About the Apriori Algorithm

236 Views Asked by At

I'm trying to find the frequent itemsets of given datas. In this case it is a simple example about the number of cars, if people in a age are married or not.

The sets of 1-itemsets and 2- itemsets are the following:

---Freq. 1-itemsets---> 9 times!
[
(1) [age:[20,24]]
(2) [age:[25,29]]
(1) [age:[30,34]]
(1) [age:[35,39]]
(2) [married:[no]]
(3) [married:[yes]]
(1) [num_cars:[0,0]]
(2) [num_cars:[1,1]]
(2) [num_cars:[2,2]]
]

---Freq. 2-itemsets---> 14 times!
[
(1) [age:[20,24],married:[no]]
(1) [age:[20,24],num_cars:[1,1]]
(1) [age:[25,29],married:[no]]
(1) [age:[25,29],married:[yes]]
(1) [age:[25,29],num_cars:[0,0]]
(1) [age:[25,29],num_cars:[1,1]]
(1) [age:[30,34],married:[yes]]
(1) [age:[30,34],num_cars:[2,2]]
(1) [age:[35,39],married:[yes]]
(1) [age:[35,39],num_cars:[2,2]]
(1) [married:[no],num_cars:[0,0]]
(1) [married:[no],num_cars:[1,1]]
(1) [married:[yes],num_cars:[1,1]]
(2) [married:[yes],num_cars:[2,2]]
]

(Don't care about the number in the parenthesis, it's just the frequent of this itemset; Given min_support in this example is 0.1)

Now I want to get the freq. 3-itemsets from the freq. 2-itemsets. In this case, I can combine two freq. 2-itemsets, whos intersection has one element. Now I have to check if all subsets (with size of 2) of this combination are element in the freq. 2-itemsets.

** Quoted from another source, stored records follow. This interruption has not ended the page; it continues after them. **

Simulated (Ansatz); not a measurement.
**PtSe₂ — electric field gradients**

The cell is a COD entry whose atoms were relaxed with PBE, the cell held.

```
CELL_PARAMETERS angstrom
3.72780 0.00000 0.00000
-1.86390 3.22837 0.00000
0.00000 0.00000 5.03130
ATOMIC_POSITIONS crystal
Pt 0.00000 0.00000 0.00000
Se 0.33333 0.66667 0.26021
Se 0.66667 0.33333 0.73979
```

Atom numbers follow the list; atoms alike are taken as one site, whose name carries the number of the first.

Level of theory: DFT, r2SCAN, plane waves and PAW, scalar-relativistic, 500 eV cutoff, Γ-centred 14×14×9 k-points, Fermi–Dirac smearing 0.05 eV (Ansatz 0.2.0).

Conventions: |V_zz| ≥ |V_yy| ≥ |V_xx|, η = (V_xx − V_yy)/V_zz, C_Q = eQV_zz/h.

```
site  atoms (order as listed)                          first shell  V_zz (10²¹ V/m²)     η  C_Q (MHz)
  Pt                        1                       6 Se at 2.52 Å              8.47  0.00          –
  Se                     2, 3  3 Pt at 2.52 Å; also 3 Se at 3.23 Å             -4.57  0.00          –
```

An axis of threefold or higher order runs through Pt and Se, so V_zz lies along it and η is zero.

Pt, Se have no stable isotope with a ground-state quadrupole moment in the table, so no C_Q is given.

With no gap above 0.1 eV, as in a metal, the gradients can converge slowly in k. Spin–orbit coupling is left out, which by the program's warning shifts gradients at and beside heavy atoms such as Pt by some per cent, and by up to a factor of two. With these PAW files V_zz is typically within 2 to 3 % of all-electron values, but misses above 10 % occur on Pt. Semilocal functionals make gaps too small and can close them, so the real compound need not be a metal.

If I do this, I get the following:

---Freq. 3-itemsets---> 6 times!
[
(1) [age:[20,24],married:[no],num_cars:[1,1]]
(1) [age:[25,29],married:[no],num_cars:[0,0]]
(0) [age:[25,29],married:[no],num_cars:[1,1]]
(1) [age:[25,29],married:[yes],num_cars:[1,1]]
(1) [age:[30,34],married:[yes],num_cars:[2,2]]
(1) [age:[35,39],married:[yes],num_cars:[2,2]]
]

But now, as you can see, I get one freq. 3-itemset, which has a frequent of 0. Thus it shouldn't be in the set of freq. 3-itemsets.

If I let compute this example from e.g. Weka (http://www.cs.waikato.ac.nz/ml/weka/), the said itemset doesn't appear in the results.

But I can generate it from combining {age:[25,29],married:[no]} and {married:[no],num_cars:[1,1]}.

So my question is:

Do I make a mistake in generating the frequent itemsets (that my program builds this one above) or do I have simply to filter the generated candidates first if the subsets are element of freq. 2-itemsets and after that if the frequent is more than 0 ???

I hope I could explain my problem clearly...

Thank you for your help!!

1

There are 1 best solutions below

0
On

For an itemset of cardinality k to be frequent, it is necessary but not sufficient for all of its (k-1)-element subsets to be frequent. After you generate candidate k-element itemsets by combining (k-1)-element itemsets and checking the subsets, you need to scan the data again and throw away the candidates that are not truly frequent.